Joe Walker On Ajax Architecture

Joe Walker of DWR fame has written an interesting piece on Ajax Architecture here, questioning how the existing round of web frameworks measure up to Ajax. He describes the extreme case in which most processing logic is moved into the Javascript code, and the server is relegated to providing data feeds.

It’s a topic that I’ve given a lot of thought to in my own Ajax coding, and in writing the book for Manning (see Chapter 5 for my full take on these topics when it comes out).

It’s nice to move as much of the Domain Model/Business Logic as possible up into the web browser - for better responsiveness - but, at the same time, there are all sorts of things that can only be done on the server, such as database connectivity, accessing legacy services or third-party libraries that don’t happen to be written in javascript, etc. And no, opening up your database to any old query submitted in the URL querystring is definitely NOT the answer to this!

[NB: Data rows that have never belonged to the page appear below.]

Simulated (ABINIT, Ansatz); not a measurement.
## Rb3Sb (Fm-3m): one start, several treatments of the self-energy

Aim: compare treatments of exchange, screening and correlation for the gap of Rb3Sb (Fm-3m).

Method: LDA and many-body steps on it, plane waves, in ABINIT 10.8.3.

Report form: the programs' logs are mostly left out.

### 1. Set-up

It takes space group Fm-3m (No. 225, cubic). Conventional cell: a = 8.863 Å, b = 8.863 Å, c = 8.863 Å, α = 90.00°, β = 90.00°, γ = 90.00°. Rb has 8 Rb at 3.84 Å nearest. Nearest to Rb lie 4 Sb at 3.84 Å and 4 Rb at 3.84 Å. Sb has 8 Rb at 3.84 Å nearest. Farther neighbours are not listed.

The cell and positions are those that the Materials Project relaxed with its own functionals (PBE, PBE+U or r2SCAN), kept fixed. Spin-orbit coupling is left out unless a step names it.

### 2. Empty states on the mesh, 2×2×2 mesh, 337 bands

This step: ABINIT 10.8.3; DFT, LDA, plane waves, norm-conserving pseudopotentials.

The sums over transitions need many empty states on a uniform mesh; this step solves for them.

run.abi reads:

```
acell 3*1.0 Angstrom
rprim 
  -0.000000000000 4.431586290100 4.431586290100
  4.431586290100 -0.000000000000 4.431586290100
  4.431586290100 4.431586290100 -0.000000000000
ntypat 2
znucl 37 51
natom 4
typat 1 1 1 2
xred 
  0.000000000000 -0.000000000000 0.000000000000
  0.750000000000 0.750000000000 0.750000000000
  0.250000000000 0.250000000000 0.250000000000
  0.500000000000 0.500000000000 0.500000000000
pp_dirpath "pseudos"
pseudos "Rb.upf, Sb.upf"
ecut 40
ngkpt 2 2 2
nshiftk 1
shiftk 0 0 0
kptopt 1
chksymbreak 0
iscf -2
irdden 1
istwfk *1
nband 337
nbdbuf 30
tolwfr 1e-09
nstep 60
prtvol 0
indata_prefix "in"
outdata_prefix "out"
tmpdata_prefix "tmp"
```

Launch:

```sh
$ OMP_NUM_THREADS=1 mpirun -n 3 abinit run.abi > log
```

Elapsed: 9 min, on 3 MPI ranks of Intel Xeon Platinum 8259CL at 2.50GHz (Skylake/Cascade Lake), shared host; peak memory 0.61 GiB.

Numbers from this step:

So, we’re kind of stuck with a split domain model, partly implemented on the client, and partly on the server. A recipe for complexity, if not downright trouble. The best solution that I’ve come up with so far is to think of the srver-side domain model as the master, and the client-side model as a slave, providing only as much model as required to improve responsiveness, and delegating to the server where it makes sense.

I’m the first to agree that that’s a very hand-wavey kind of solution, and there’s still a lot of thinking and doing still to go on this topic. Any fellow hand-wavers welcome to pitch in their $0.02.